Bank of America (NYSE:BAC) has taken a number of steps to position itself for future growth, but it remains vulnerable in a number of areas, and when an inevitable slowdown in the economy is taken into consideration, along with existing headwinds, it appears it would be best to hold onto shares of the giant bank, but not to add to a position at this time.
The obvious caveat to that would be if the share price takes a big hit, which would of course be a buying opportunity. But over the near term, there is a lot to be concerned about, as there is a lack of visibility in a number of areas which make it difficult to know the direction the firm will take.
One of the positive catalysts for Bank of America is it does have some momentum going for it since it fell to a little over $5 per share in the latter part of 2011. In early 2009 it plummeted to almost $3 per share before rebounding.

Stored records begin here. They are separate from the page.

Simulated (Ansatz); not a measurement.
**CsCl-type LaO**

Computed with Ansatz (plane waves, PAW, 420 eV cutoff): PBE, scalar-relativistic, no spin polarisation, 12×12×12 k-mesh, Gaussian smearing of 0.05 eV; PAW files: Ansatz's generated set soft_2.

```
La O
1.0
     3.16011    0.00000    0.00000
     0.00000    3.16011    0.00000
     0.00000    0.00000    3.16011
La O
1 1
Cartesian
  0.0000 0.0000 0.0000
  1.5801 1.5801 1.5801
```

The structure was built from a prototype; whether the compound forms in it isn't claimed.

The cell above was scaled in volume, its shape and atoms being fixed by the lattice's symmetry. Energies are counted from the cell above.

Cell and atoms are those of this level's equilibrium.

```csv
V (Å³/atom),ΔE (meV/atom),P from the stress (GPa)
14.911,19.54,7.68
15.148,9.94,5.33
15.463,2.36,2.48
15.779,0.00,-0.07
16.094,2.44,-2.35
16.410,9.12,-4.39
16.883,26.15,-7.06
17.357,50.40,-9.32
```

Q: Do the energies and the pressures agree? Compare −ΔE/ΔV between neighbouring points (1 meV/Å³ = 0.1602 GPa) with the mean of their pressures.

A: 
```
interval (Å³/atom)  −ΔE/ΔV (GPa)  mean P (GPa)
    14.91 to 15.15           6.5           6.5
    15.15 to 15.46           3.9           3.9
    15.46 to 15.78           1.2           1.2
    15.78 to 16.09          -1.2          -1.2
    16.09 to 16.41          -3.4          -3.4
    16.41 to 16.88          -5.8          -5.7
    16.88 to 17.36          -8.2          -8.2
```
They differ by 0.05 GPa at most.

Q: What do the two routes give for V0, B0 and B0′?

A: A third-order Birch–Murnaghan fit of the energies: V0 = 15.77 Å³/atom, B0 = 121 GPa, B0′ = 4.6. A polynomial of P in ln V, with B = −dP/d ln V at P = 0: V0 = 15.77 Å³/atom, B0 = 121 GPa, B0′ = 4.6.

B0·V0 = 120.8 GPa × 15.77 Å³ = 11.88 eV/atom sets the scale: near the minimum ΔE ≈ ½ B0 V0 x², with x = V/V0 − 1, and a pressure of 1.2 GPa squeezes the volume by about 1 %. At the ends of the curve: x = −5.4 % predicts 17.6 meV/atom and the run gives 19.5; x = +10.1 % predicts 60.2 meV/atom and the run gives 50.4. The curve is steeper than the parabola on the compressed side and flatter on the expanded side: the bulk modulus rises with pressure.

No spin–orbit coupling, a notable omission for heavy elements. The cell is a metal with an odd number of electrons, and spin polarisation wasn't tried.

Another positive for the stock is the company's continual focus on strengthening its balance sheet. So far it has brought about better capital ratios, and that should continue into the future.
On the revenue side, Bank of America is competing strongly with a variety of new products, which bodes well for the long term once it shrinks the negative catalysts that continue to weigh on the performance of the company.
At this time, most of its performance is associated with improved efficiencies and lowering costs, rather than improving revenue. Once it is able to transfer from a defensive to an offensive strategy, the company should be able to generate solid returns. I don't believe BofA is there yet, and it could take a couple of more years to reach that level.
The trajectory of the share price and ongoing headwinds suggests it may be time to take a break with Bank of America and wait for more clarity in the near term. It looks like it could be ready to correct in the not too distant future based upon headwinds and the pace of upward movement in the share price of the company over the last year.
As with most of the banking and/or financial industry, regulatory issues remain a concern; one that makes it impossible to fairly accurately project the performance of Bank of America and other financial institutions.
Along with that is the ongoing litigation, which for the same reason as additional regulations, clouds the short-term future of Bank of America. This regulatory and litigation environment will continue for some time. Only when that settles down and becomes more visible will we get a clearer picture of the company.
Continuing to weigh on Bank of America is the low interest rate environment, which it appears the Federal Reserve will continue to maintain for a long time. Until that changes, it must always be included in an assessment of the firm.
Other catalysts weighing on BofA are derivative positions, a decrease in loans, and deposits pricing pressure, which combined continue to pressure the top line.
Bank of America has done better with shrinking operating expenses via cost-cutting measures, but other areas of the company are sure to increase costs.
For example, the company will continue to invest in itself, and while that is probably good for the long term outlook of the company, over the next year or so it will result in downward pressure.
The weakness of the company as it works to adapt itself to the changes in regulations will be exposed when the next recession hits. If it doesn't happen for a couple of years, Bank of America may not be impacted in a big way. If it happens sooner than later, it will definitely take a big hit because of the lack of growth catalysts to overcome a recession. The depth of the recession will also determine the amount of the effect.
Taken together, it looks like headwinds will overcome tailwinds, and the stock will likely take a dip for a period of time. At that point in time it would be time to add to a position. For now I would hold off until the share price corrects.
Disclosure: I have no positions in any stocks mentioned, and no plans to initiate any positions within the next 72 hours. I wrote this article myself, and it expresses my own opinions. I am not receiving compensation for it (other than from Seeking Alpha). I have no business relationship with any company whose stock is mentioned in this article.